In addition, IDT president and chief executive Len Perham, who steered the company into the MPU business in 1995, has relinquished his post as president, and will step down as chief executive officer at the end of the year.

Perham, who five years ago had been warned by colleagues to stay far away from the MPU business, denied that his resignation was tied to IDT's failure in the microprocessor market. He said, for instance, that company executives had been telling investors over the past two quarters that it was exploring opportunities for Centaur and its WinChip business.

"The cost of the R&D in that business, at the accelerated rate with which Intel started to bring out processors, was phenomenally high and very damaging to us," Perham said in an interview.

In its fiscal 1999, IDT posted a loss of $41.2 million on revenue of $540.2 million.

Whether the two announcements are a coincidence or related, the timing of Perham's resignation is still appropriate, said Justin Burgin, an analyst at Olde Discount Corp. (Detroit). Back in the black in its latest quarter, IDT (Santa Clara, Calif.) is ready to make another transition, Burgin said. "A lot of things came together at once, where it was time to bring somebody else in," he said. "You didn't want Perham quitting at the toughest time for the company."

Jerry Taylor, executive vice president of IDT, has been named president and is expected to move into the chief executive role at the end of the year. Taylor has been largely responsible for IDT's efforts to diversify into the communications market. In its first quarter of fiscal 2000, more than 70 percent of IDT's revenue was derived from the communications industry.

"The thing that was really forcing [the Centaur divestiture] to a head was that our communications products were being greeted with enormous approval and enthusiasm, and Centaur's a tremendous distraction inside the company," Perham said.

According to analyst A.A. LaFountain III of Needham & Co. Inc. (New York), IDT's struggling WinChip processor line reduced the company's sequential revenue growth rate by 2 percent during its first fiscal 2000 quarter.

"Exiting the WinChip business removes a major drag on earnings and reinforces the company's focus on communications-oriented products and markets," LaFountain wrote in a report.

IDT expects to close a deal this quarter that will involve either selling or licensing its WinChip X86 microprocessor technology and certain assets of its Centaur design subsidiary.

In its financial report, IDT said revenue for its first fiscal quarter, ended June 27, rose 1.6 percent to $154 million, up from $153 million in the same period last year. Net income totaled $1.4 million, compared with a $50.9 million loss in the year-ago quarter.

Perham said revenue and bookings in IDT's core business — communications memory, SRAM, and logic products — "are the best we've seen in well over a year." Bookings of products acquired from Quality Semiconductor have exceeded expectations, he added.
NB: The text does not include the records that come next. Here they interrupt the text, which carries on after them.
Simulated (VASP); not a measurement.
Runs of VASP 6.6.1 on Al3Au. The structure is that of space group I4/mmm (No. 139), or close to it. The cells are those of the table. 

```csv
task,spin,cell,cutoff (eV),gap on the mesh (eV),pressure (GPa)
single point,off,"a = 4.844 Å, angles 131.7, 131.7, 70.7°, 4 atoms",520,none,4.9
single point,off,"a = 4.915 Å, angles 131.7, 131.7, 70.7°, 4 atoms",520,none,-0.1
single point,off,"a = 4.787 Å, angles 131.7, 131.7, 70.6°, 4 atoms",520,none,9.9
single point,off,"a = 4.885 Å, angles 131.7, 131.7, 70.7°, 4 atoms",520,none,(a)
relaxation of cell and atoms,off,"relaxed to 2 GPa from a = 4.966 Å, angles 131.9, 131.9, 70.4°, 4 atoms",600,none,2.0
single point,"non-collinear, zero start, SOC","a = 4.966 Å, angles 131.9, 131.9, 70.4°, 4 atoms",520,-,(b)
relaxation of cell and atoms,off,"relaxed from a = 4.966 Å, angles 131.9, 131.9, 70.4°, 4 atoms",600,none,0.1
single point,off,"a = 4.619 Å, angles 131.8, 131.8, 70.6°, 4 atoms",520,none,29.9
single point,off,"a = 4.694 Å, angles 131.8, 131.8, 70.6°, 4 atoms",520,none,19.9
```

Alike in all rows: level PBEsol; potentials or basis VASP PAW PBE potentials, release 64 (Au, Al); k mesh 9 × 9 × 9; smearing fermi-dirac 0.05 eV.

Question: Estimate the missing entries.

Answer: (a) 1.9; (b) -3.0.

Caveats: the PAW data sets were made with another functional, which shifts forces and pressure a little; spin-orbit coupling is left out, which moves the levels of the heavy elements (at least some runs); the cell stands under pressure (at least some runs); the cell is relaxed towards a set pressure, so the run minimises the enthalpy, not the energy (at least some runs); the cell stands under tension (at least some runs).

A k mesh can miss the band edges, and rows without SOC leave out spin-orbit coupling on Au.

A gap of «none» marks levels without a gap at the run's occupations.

In the MPU market, sales of IDT's WinChip processors fell "significantly" from the previous quarter, the vendor said. While disappointed with the fate of Centaur, Perham said "the company is feeling good, product-wise."

Perham, who has been with IDT for 16 years, said he will remain on board to head Clear Logic Inc., another IDT subsidiary.

"I'm probably going to go from a board position to a very active role in managing that business and find out what's going on there and find out if that is in fact a company that's going to go public or a company that we ought to fold the technology back inside of IDT," he said.

Clear Logic, which handles IDT's family of products that second source devices of Altera Corp., is expected to break even in the fourth calendar quarter of 1999.